Re: [OMPI devel] [devel-core] [RFC] Runtime Services Layer

Ralph H Castain Tue, 28 Aug 2007 14:48:58 -0400

On 8/27/07 7:30 AM, "Tim Prins" <[email protected]> wrote:

> Ralph,
> 
> Ralph H Castain wrote:
>> Just returned from vacation...sorry for delayed response
> No Problem. Hope you had a good vacation :) And sorry for my super
> delayed response. I have been pondering this a bit.
> 
>> In the past, I have expressed three concerns about the RSL.
>> <snip>
>> 
>> My bottom line recommendation: I have no philosophical issue with the RSL
>> concept. However, I recommend holding off until the next version of ORTE is
>> completed and then re-evaluating to see how valuable the RSL might be, as
>> that next version will include memory footprint reduction and framework
>> consolidation that may yield much of the RSL's value without the extra work.
>> 
>> 
>> Long version:
>> 
>> 1. What problem are we really trying to solve?
>> If the RSL is intended to solve the Cray support problem (where the Cray OS
>> really just wants to see OMPI, not ORTE), then it may have some value. The
>> issue to date has revolved around the difficulty of maintaining the Cray
>> port in the face of changes to ORTE - as new frameworks are added, special
>> components for Cray also need to be created to provide a "do-nothing"
>> capability. In addition, the Cray is memory constrained, and the ORTE
>> library occupies considerable space while providing very little
>> functionality.
> This is definitely a motivation, but not the only one.

So...what are the others?

> 
>> The degree of value provide by the RSL will therefore depend somewhat on the
>> efficacy of the changes in development within ORTE. Those changes will,
>> among other things, significantly consolidate and reduce the number of
>> frameworks, and reduce the memory footprint. The expectation is that the
>> result will require only a single CNOS component in one framework. It isn't
>> clear, therefore, that the RSL will provide a significant value in that
>> environment.
> But won't there still be a lot of orte code linked in that will never be
> used?

Not really. The only thing left would be the stuff in runtime and util.

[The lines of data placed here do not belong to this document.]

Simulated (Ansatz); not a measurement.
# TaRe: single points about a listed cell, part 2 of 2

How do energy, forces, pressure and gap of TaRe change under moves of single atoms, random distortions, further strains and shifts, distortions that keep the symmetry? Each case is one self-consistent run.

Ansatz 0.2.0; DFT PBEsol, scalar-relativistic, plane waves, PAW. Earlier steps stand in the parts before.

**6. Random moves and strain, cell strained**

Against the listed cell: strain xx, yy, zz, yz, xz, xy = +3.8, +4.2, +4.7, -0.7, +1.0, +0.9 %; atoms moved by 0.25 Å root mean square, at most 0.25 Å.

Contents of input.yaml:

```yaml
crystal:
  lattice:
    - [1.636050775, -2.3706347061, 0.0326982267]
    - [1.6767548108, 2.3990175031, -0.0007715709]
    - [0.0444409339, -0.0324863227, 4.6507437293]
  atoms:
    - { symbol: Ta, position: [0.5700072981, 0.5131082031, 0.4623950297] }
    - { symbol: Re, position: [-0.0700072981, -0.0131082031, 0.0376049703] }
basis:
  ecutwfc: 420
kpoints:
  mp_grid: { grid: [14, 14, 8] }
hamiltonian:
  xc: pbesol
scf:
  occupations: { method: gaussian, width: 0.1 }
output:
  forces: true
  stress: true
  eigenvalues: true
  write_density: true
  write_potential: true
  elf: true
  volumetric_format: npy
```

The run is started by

We have talked for years about creating an ORTE "services" framework -
basically, combining what is now in the runtime and util directories into a
single framework ala "svcs". The notion was that everything OS-specific
would go in there. What has held up implementation is (a) some thought that
maybe those things should go into OPAL instead of ORTE, and (b) low priority
and more important things to do.

However, if someone went ahead and implemented that idea, then you would
have a "NULL" component in the base that basically does a "no-op", and a
"default" component that provides actual services. Thus, for CNOS, you would
take the NULL component (so you don't open the framework's components and
avoid that memory overhead), and away you go.

I don't see how the RSL does anything better. Admittedly, you wouldn't have
to maintain the svcs APIs, but that doesn't seem any more onerous than
maintaining the RSL APIs as we change the MPI/RTE interfaces.

> 
> Also, a RSL would simplify ORTE in that there would be no need to do
> anything special for CNOs in it.

But if all I do is remove the ORTE cnos component and add an RSL cnos
component...what have I simplified?

> 
>> 
>> If the RSL is intended to aid in ORTE development, as hinted at in the RFC,
>> then I believe that is questionable. Developing ORTE in a tmp branch has
>> proven reasonably effective as changes to the MPI layer are largely
>> invisible to ORTE. Creating another layer to the system that would also have
>> to be maintained seems like a non-productive way of addressing any problems
>> in that area.
> Whether or not it would help in orte development remains to be seen. I
> just say that it might. Although I would argue that developing in tmp
> branches has caused a lot of problems with merging, etc.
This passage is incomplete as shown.